2.2.5. Land Use Data

The Hungarian coverage of the CORINE [30] land cover database for the year 2018 was used to delineate croplands in the country. The 1:100,000 scale datasets have a minimum mapping unit of 25 ha for patches and a minimum width of 100 m for linear elements. A total of 44 land cover and land use categories are included in the dataset, 28 of which are appropriate for Hungary [30]. All assessments and the map visualization of the results were based on the cropland areas (see Figure 1).

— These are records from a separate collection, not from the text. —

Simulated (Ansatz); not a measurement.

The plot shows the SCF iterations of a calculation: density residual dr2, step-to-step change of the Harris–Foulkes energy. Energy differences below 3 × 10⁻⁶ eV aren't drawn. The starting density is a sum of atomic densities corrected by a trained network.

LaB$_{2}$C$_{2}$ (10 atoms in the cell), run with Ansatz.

2.2.6. Map Series of Soil Types and Soil Properties

The unified national soil type and soil property maps of Pásztor et al. (2020, 2018, 2017, 2015) [41,42,43,44] provided the soil information base for the assessment. A total of 41 soil types, belonging to 9 main soil type groups of the Hungarian Soil Classification System [45], are covered by the dataset. Soil chemical and physical data include pH, calcium carbonate content, organic matter content and texture. The map series are all produced at a 100 m resolution and can be viewed on the dosoremi.hu website. The 100 m resolution of the soil maps was considered to be sufficiently detailed for parcel-scale productivity evaluation, and therefore this spatial resolution defined the resolution of the assessment. There is a slight difference in the semantic component of the soil type maps and the soil type information in the AIIR dataset (Table 1). There are soil types in the national soil map with areas covering <1% of the country that are not available in the AIIR dataset, or which are available only with a very limited sample size. These were not sufficient for statistical tests. This minor inconsistency required an expert-based modification of the final evaluation system.

2.3. Data Preparation

A quality and consistency check of the AIIR dataset was carried out in the first phase of the data preparation to filter out typos and false records. Inconsistent records (outliers), such as soil samples with high carbonate content and low pH, were excluded from the dataset. We then selected those records from the AIIR dataset that corresponded to agricultural parcels of intensive (i.e., high fertilizer use) cultivation. The selection was made based on the amount of fertilizers applied, and records containing at least 125 kg × ha−1 of nitrogen and 30 kg × ha−1 of active phosphorus input were kept. In this way, the analysis of the current assessment focused on data from intensively cultivated fields.
Winter wheat (Triticum aestivum), maize (Zea mays) and sunflowers (Helianthus annuus), which have been sown on up to 80% of the croplands in Hungary [46] in recent decades, were selected for the productivity evaluation. In order to establish a common basis for the analysis, the yield data of these three main crops from each parcel of the dataset were normalized to a scale of 1 to 100. For the same reason, the GPP values were also normalized to a scale of 1 to 100. Normalization was applied to all wheat, maize and sunflower yield data in the five years covered by the AIIR database and to all cropland pixels in the GPP dataset.
The AIIR database with normalized yield data and the normalized GPP dataset were integrated with the climate geodatabase into a single geodatabase using geographical coordinates as unique identifiers. The result was a georeferenced dataset created to include all soil, climate, management and yield data. Productivity analysis was carried out using information of the georeferenced pixels, including their geographical coordinates.
The GPP data, originally produced at 500 m resolution, were downscaled to 100 m resolution and normalized to values between 1 and 100. The downscaling was performed by the nearest neighbor resampling method The SRTM data, which were originally produced at 30 m resolution were generalized to 100 m resolution using the bilinear interpolation technique.
All datasets were converted to the Uniform National Projection System (EOV) to create a coherent geodatabase.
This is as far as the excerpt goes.